You probably should not have raised the issue of ignorance.
There is no need to abandon any of the sciences because of religion. And sadly, atheists on-line tend to demonstrate considerable ignorance about science as well. Many scientists are also people of faith, including the giants of science.
“now tell me… compared to all of the observable testable and repeatable successes that science has provided… ”
You failed to mention all of the many thousands of theories that have fallen by the way side, the false pronouncements, the mistakes and frauds. Let’s talk about all of the failures that science has provided, just to be fair.

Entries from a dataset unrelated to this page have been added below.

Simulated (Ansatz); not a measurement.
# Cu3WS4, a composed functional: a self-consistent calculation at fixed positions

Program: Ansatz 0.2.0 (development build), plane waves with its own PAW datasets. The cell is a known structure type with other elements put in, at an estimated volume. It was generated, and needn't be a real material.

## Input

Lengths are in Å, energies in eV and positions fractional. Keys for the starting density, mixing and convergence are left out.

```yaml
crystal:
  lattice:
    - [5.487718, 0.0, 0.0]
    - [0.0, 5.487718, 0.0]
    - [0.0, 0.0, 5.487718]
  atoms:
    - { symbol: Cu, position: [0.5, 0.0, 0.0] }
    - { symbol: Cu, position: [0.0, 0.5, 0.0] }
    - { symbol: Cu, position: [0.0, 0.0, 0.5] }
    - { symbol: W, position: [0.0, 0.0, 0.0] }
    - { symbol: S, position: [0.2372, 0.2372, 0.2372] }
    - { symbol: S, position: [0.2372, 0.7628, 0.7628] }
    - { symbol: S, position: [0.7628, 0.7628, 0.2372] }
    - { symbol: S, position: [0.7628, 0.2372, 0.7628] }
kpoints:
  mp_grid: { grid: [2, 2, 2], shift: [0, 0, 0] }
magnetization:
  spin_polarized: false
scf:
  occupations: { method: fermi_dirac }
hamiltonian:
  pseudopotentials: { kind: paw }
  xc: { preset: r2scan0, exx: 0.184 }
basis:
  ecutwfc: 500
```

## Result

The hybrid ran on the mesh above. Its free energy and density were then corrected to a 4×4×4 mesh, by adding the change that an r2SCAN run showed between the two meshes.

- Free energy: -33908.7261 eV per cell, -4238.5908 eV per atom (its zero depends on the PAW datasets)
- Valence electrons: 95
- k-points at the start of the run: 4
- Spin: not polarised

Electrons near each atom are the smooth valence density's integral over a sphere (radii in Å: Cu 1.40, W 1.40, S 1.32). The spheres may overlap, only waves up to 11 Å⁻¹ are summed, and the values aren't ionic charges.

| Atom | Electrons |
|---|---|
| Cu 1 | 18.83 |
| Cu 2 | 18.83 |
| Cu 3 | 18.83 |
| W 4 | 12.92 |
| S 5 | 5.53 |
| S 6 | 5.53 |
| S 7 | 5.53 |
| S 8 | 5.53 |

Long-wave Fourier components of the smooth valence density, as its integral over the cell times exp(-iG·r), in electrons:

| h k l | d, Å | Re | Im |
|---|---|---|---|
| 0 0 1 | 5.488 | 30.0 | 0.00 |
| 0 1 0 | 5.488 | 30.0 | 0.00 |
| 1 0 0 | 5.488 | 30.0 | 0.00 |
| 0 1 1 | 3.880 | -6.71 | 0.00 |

Oh, wait, your value system, atheism, does not encourage fairness. It has no ethical or moral code, it does not condemn homophobia, or murder, or racism, or stealing. As long as you survive to reproduce – oh wait, that’s a problem isn’t it?
tallskin2
Cassandra says: “There is no evidence that God does not exist. But there is evidence of God’s existence, in the form of testimony from most of humanity for as long as humans have left records. Atheists simply chose to reject that evidence in deference to their lack of evidence.”
Priceless, simply priceless.
Soupy
So the sole belief of christianity (There is a god) is really, at it’s root, that all those who don’t believe are wrong, evil, and condemned to hell. While they insist that this is not a prejudice
so do homophobes
and racists
and misogynists.
the crustybastard
@WillBFair: I don’t need anyone to teach me logic.
Ah, well…that explains it.
Atheism = prejudice
It is always intriguing to watch soupy prevaricate.
The problem in the post he has spammed the board with is simple – Christianity teaches that all people are imperfect, everyone.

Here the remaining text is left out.